In the lead-up to NATO's Kosovo bombing campaign in 1999, U.S. media coverage took a propagandistic tone—blaming a long-standing, multifaceted conflict almost entirely on the Serbs, or even solely on one man, Slobodan Milosevic. At the time, FAIR pointed to the region's complex history of ethnic confrontation, including the chronic turmoil of the 1980s, when it was the Albanian majority, then enjoying broad political autonomy, that was accused of discrimination and abuses aimed at driving out the Slavic minority (Extra!, 5-6/99).
Much of the media portrayed the Kosovo conflict as little more than a racial pogrom orchestrated by the Serbs for the simple purpose of satisfying their own consuming hatreds. The fact that Serbian atrocities were taking place in the context of a full-scale armed Albanian guerrilla insurgency was often strangely missing.
Now an almost identical ethnic clash has erupted in neighboring Macedonia, but the press's coverage is almost a reverse image of its Kosovo reporting. In each case, reporters and pundits have deferred to U.S. officials' view of the situation: While the war in Kosovo was blamed on the Serbian authorities rather than the Albanian guerrillas, blame for today's clashes in Macedonia is placed mostly on the shoulders of the Albanian insurgents rather than the pro-NATO government.
In October 1997, when the Kosovo Liberation Army first began shooting at Serbian police and civilian officials, New York Times editorialists (10/23/97) blamed the Serbs. They wrote that the disturbances proved "the adage that those who make peaceful revolutions impossible make violent ones inevitable." Since 1989, the editorial explained, Albanians had been peacefully campaigning for a restoration of Kosovo's political autonomy, but "recently some Albanians, frustrated that politics is getting them nowhere, have turned to attacks" on the Serbian government.
The editorial condemned the Serbs' response as "indiscriminate repression"— though by that point, very early in the conflict, Serbia's heavy-handed police maneuvers had caused few civilian deaths—and called on Washington to "increase the pressure on Belgrade" to carry out reforms and allow international monitors. No pressure or demands on the Albanian militants were urged.

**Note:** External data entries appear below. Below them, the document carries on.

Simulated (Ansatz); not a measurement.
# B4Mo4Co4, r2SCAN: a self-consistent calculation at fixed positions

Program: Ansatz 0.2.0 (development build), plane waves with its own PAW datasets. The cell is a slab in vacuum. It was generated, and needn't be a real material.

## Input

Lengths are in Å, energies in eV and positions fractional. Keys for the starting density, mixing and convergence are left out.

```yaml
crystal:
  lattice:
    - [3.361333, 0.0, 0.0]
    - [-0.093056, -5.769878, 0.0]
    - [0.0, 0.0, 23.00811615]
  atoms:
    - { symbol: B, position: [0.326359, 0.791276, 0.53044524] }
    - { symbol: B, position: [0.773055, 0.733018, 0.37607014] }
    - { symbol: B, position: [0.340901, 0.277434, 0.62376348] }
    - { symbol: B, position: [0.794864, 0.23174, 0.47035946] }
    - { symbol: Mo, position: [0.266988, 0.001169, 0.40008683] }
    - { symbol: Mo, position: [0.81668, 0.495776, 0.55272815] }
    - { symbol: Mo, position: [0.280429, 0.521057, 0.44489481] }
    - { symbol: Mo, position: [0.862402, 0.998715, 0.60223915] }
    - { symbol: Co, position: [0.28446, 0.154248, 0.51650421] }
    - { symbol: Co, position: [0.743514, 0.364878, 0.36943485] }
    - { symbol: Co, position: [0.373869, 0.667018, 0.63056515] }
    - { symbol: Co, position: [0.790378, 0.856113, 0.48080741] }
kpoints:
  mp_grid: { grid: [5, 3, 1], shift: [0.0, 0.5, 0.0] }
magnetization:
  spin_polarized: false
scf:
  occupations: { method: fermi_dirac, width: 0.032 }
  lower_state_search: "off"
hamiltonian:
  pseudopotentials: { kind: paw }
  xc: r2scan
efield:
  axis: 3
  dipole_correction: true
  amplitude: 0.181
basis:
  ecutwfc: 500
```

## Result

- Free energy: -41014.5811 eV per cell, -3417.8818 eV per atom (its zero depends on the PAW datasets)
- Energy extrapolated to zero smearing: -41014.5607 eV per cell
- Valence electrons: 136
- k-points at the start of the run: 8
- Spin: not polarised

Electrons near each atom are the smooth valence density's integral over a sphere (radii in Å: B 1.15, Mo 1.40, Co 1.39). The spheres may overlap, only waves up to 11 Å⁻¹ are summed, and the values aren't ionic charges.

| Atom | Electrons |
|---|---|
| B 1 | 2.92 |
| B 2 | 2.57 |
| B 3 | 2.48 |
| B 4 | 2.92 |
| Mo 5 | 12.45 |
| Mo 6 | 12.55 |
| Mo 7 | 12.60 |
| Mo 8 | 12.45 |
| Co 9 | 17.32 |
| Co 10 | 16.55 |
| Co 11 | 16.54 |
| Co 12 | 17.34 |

Contrast that with a recent Times editorial (3/13/01) on the sudden wave of Albanian guerrilla attacks in Macedonia. Far from accusing the Macedonian government of provoking Albanians' anger, the editorialists declared that
the West must make clear to this militant [Albanian] fringe that they will not be allowed to set off another Balkan war. . . . Macedonia itself must summon the political and military strength needed to blunt this challenge. . . . Responsible Albanian political leaders in Kosovo must now be equally forthright in isolating the armed militants. . . . If they cannot do so effectively, NATO may have to increase its military pressure on the guerrillas.
Yet just like the Kosovars, the Albanians of Macedonia have been subject to heavy state repression in the recent fighting. According to Human Rights Watch, government forces have engaged in "wanton destruction and looting of villages" populated by Albanians. Moreover, the fighting follows a decade of Albanian disillusionment with what they see as fruitless political dialogue amid constant Slavic police brutality. Although Kosovo's nationalist clashes were, until recently, more frequent than Macedonia's human rights organizations in Macedonia have documented a long and persistent record of ethnic abuses that have been all but ignored in the U.S. (Institute for War & Peace Reporting, 3/21/01; Fair.org, 4/13/01).
Reporters writing about the current rebellion have largely tiptoed around the subject of Macedonian human rights abuses. In a piece about the mobilization for war among ethnic Albanian expatriates in the U.S., the New York Times' Chris Hedges (3/19/01) tersely noted that Albanians in Macedonia "complain of discrimination and harassment from Macedonia's Slav majority."
Yet during the Kosovo war, Hedges spoke passionately about pre-war abuses in Serb-ruled Kosovo; calling it "a phenomenally repressive and brutal government," and argued that "the Serbs forfeited their right to rule Kosovo by that kind of behavior" (NPR's Talk of the Nation, 6/7/99).
What explains the media's reluctance to condemn abuses in Macedonia as forcefully as they did the Serbian crackdown in Kosovo? As usual, reporters and editors seem to be taking their cues from U.S. policymakers. In the Kosovo conflict, secretary of state Madeleine Albright and her aides were determined to "unite the Europeans behind air strikes by clearly defining the aggressor and the victim" (James Rubin, Financial Times, 9/30/00).
By contrast, Macedonia is viewed by U.S. policymakers across the political spectrum as a loyal regional partner of NATO and a bulwark against instability. Far from hoping to launch "humanitarian-"- airstrikes against the country, U.S. and European officials have acted to shore up the shaky Macedonian government.
But journalists should not let the calculations of policy planners influence their coverage of human rights issues in the Balkans. Violence on both sides must be reported, and the grievances of each side examined. Just as the media were irresponsible in framing the Kosovo war as a simple story of Serbian violence against Albanians, they should not play down the very real abuses committed against Albanians by the pre-NATO government of Macedonia.